Tokyo's subway system is famed for its cleanliness and efficiency but also its carriage-busting crowds, and a crush of visitors for the 2020 Olympics could paralyze it, a new study has warned.
Professor Azuma Taguchi of Tokyo's Chuo University used a mathematical model to predict the flow of passengers on a hypothetical day during the Summer Olympics, when some 1.3 million spectators might join eight million regular commuters in the greater Tokyo area.
"Fatal congestion" could occur in stations nearest to the Games venues while major transfer stations and key lines could be paralyzed by overcrowding.
"We will see a 10-20 percent increase in the number of passengers at major transfer stations as spectators join commuters," he told AFP.
"Once traffic congestion occurs, that will create long queues that would then halt the whole network," he warned.
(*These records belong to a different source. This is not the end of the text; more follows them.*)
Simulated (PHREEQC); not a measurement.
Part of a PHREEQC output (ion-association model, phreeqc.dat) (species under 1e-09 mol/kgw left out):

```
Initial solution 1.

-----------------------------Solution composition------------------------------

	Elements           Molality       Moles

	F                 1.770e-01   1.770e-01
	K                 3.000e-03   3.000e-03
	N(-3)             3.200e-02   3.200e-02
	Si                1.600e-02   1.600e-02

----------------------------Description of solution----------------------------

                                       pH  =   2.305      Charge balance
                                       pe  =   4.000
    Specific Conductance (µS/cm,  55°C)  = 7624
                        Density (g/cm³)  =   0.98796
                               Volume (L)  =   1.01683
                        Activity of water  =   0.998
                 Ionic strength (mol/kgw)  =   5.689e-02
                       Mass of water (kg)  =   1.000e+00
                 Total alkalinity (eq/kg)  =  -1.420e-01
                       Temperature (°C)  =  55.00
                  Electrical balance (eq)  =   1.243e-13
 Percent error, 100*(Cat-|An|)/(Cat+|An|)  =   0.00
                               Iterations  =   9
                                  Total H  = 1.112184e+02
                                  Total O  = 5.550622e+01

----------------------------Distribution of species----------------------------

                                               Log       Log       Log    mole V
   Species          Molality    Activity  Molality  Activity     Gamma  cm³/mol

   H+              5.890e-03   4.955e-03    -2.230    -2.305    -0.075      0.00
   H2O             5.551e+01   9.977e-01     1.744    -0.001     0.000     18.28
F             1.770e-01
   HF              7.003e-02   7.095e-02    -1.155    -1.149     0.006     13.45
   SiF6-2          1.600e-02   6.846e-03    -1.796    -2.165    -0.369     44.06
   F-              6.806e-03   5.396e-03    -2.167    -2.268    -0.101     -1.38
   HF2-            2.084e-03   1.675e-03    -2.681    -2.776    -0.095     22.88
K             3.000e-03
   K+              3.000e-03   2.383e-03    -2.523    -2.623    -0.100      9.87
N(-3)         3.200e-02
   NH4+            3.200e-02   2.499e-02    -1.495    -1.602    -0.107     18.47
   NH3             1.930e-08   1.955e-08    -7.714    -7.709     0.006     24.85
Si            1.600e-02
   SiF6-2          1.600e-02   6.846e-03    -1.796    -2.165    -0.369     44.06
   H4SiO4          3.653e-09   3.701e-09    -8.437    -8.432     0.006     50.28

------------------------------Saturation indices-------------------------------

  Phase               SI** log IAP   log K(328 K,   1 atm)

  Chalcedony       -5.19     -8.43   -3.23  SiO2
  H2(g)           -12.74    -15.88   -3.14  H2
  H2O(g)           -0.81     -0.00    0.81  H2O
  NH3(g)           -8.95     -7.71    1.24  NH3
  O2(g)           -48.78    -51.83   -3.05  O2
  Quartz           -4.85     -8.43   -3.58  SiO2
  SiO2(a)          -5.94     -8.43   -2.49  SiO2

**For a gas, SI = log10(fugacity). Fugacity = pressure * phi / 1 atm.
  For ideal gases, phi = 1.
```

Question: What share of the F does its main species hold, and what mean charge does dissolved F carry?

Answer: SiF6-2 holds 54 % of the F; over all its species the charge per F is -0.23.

Taguchi added the most effective solution would be for commuters to stay home during peak Olympic travel hours, with workers taking a day off, working remotely or commuting at different hours.
A similar scheme was encouraged in London during the 2012 Olympics, when many Londoners decided to stay home or alter their travel schedules to avoid crowds.
Tokyo's rush-hour commutes are already infamous for trains crammed full of passengers, with subway staff deployed along platforms in a bid to prevent accidents and stop doors being blocked by desperate commuters.
Taguchi wants to see stations near Olympic venues shut down altogether for events so spectators will walk from nearby stations, or get to events early.
"We need this mentality that waiting and walking are part of the joy of watching the Games," he said.
He cited the example of London's Wimbledon tennis championship, where long but orderly queues have become part of the experience, but acknowledged that conditions in Tokyo might not be as conducive to lengthy walks and wait times.
Getting visitors to "walk for 20 minutes during Tokyo's hot and humid summer would require some creative ideas," he said.
Tokyo 2020 organizers told AFP they have been studying measures to keep transport running smoothly during the games, but have yet to draw up a final plan.
They are coordinating with Tokyo city and Japanese government officials "to conduct the first-ever large-scale TDM (transport demand management) in Japan," said spokeswoman Kana Enomoto.
"The plan needs cooperation from companies, but that would affect their business activities and sales, meaning it would not be a simple task," she said.
A test run involving commuters travelling to work at later times or not at all could take place as soon as this year, with the country gearing up for a major influx of visitors in 2019 for the rugby World Cup.